Karen Russell: Her New Historical Fiction Is Set in a Dust Bowl

Karen Russell (photo by Michael Lionstar)

“So, a lot of this book, you know, is engaging with some of the racist, dehumanizing attitudes that in my mind have a role to play in the environmental disaster we call the Dust Bowl,” said Karen Russell, who is passionate about the themes of her new novel, The Antidote. I talked with her via Zoom from her home in Portland, Oregon, a week after she appeared at Prairie Lights in Iowa City.

“We don’t often think of these things. I didn’t grow up connecting American settler colonialism with the Dust Bowl. I didn’t connect the forcible removal and the dispossession of Native nations and their citizens with the Joads. I didn’t see one as causal of the other. I didn’t think of one as a driver of the economic ecological disaster we now call the Dust Bowl.

“But during my research,” she continued, “that started to feel like the great open secret of the West, right? In this novel, I’m interested in the kind of omissions and erasures and distortions in the stories we tell about our own lives and the stories we pass down to our children, but also in these national myths that can really cover over the blood-red costs to real people and to these ecosystems that give us everything.”

Now, maybe you read those words and jumped to the conclusion that The Antidote is a polemic, more argument than novel. Nothing could be further from the truth.

Instead, The Antidote is a deeply human story—with a hearty and skillfully executed dose of magical realism—told from multiple points of view as the people of the fictional community of Uz, Nebraska, contend with two real-life natural disasters that upend their individual and communal lives in profound and mysterious ways.

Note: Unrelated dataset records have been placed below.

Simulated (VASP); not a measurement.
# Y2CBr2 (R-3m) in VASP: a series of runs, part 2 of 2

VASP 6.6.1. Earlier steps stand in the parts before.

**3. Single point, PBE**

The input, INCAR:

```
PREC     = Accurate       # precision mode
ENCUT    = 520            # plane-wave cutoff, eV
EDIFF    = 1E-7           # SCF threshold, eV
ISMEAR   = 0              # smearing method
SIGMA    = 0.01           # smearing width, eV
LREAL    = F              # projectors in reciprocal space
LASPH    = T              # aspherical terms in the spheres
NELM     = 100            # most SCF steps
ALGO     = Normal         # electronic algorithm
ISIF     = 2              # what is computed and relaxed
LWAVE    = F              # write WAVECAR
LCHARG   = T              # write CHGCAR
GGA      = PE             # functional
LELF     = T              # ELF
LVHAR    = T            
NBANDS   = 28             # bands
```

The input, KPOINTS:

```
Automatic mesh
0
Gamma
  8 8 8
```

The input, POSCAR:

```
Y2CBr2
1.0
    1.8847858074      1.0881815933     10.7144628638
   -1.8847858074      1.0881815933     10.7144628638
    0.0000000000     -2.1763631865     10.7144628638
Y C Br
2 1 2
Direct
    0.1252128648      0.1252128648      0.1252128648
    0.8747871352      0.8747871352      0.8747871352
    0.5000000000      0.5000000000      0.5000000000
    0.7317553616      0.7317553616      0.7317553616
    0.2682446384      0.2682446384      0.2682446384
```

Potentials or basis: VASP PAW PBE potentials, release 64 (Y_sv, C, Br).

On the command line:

The novel draws from three main sources: One, the Book of Job: “[The characters in The Antidote] start to have sort of a collective understanding of the ways that they might be united in the same mystery, in something much larger, really than any individual storyline.” Two, Toni Morrison’s 1998 collective-consciousness novel Paradise: “I felt a connection to that book because it shows scapegoating mechanics, and I think we’re seeing that everywhere today.” And three, maybe subconsciously, from The Wizard of Oz: “I feel ambivalent at best and sort of alarmed that that’s the lens that people bring.”

The book’s titular character (yes, The Antidote is also a name) serves as a vault for people’s memories. She slips into a trance as individuals share a memory—good or bad—that they want to forget, at least for the time being. If you bring back your receipt, she’ll slip into another trance and recite your memory back to you. At least, that’s her procedure before the Black Sunday dust storm of 1935, which leaves her devoid of everyone’s memories.

Of the character named The Antidote, Russell said, “She’s not the protagonist, but she’s that idea of a vault of memory, a kind of library, an archive, like an aquifer. All of that felt important to me, because one of the things the book led me to see or think about was how these private omissions that feel absolutely individual can aggregate into something like a mass forgetting or a mass denial.”

Dell, a young woman determined to apprentice herself to The Antidote and to win a basketball championship no matter what obstacles stand in her way, is also a vivid character whose quest for hoops glory is suggestive of the human tendency to pursue something of lesser importance while turning away from something of great importance. “There’s a kind of Pyrrhic victory for this team in the book,” Russell said. “It’s happening across these characters, these life stories. When does optimism tilt into delusion? . . . There’s something beautiful about the found family of a team and becoming like one organism. . . . But I was also thinking about how these same qualities in other contexts become fuel for so much destruction.”

The Antidote may be set in 1930s, but it resonates deeply with challenges we face collectively  today. “There are a lot of overlapping crises right now,” Russell said, “and there is no single antidote, right?”

Maybe not, but The Antidote is a singular accomplishment, and I cannot recommend it highly enough.